That was exactly what I felt soon after word was leaked: it would not have been made public if there were doubt on either side. And every pundit has an opinion, and confidence therein, as to what the appointment means: a disaster, a stroke of genius, little in between.

But what strikes me as most interesting about it—along with the other appointments Obama has made so far—is what it suggests about the president-elect, from his conception of his embryonic administration to the size and contours of his ego.

It strikes me that most commentators are so sure of their opinions, that they are not taking time to reflect. This commentator does some reflecting. After outlining the commentary of Tom Friedman, David Ignatius and David Broder (many at MSNBC and CNN quote Friedman as if he were a sage, rather than a columnist), he posits the strengths of the appointment.

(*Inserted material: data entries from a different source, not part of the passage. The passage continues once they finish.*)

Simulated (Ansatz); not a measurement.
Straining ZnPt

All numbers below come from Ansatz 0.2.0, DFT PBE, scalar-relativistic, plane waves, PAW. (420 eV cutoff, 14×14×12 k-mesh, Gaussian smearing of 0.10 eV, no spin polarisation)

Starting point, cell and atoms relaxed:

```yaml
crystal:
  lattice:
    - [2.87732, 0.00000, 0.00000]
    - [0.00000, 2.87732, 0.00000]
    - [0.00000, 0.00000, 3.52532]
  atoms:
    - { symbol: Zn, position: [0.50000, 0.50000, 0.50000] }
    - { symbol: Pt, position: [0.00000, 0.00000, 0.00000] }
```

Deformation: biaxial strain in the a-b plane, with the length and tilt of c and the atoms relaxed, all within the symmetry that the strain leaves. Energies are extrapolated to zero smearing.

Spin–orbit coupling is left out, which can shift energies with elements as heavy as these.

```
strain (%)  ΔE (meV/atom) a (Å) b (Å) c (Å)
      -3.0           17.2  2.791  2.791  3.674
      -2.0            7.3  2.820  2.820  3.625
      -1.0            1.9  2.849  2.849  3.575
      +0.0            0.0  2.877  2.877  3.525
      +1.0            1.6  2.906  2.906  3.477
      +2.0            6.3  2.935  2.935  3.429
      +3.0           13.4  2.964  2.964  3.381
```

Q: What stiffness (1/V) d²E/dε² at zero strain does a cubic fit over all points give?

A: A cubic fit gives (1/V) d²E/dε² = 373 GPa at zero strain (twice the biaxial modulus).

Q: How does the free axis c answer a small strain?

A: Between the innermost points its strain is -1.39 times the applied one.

But for Obama and his inner circle—notably Rahm Emanuel, his new chief of staff, whose fingerprints are all over the Clinton gambit—Hillary brings an array of strengths to the table, and many of what critics see as her problematic qualities can be viewed instead as assets. Her existing relationships with world leaders and her global star power would allow her to walk into foreign capitals and deal with the president or prime minister on level footing. And in the face of a cratering economy likely to consume the first year (or more) of Obama’s term, handing off the foreign-policy legwork to a savvy, tough, high-profile surrogate with roundly acknowledged expertise on the relevant issues holds no small appeal.

And more:

Then there are the more subtle advantages to picking Hillary. Foreign policy is prone to internecine conflict in any administration, with the secretaries of State and Defense, the national-security adviser, and often the vice-president all jockeying for position. And Obama’s regime—with Joe Biden in the building and Robert Gates likely to remain atop the Pentagon—will be no exception. But Clinton is much closer to Biden than most people realize; that campaign gaffe of his about her making a better V.P. than him was more like a Freudian slip. And Gates, like many Republicans, is said to respect Hillary immensely; indeed, no Democrat is regarded more highly by the opposition and the generals.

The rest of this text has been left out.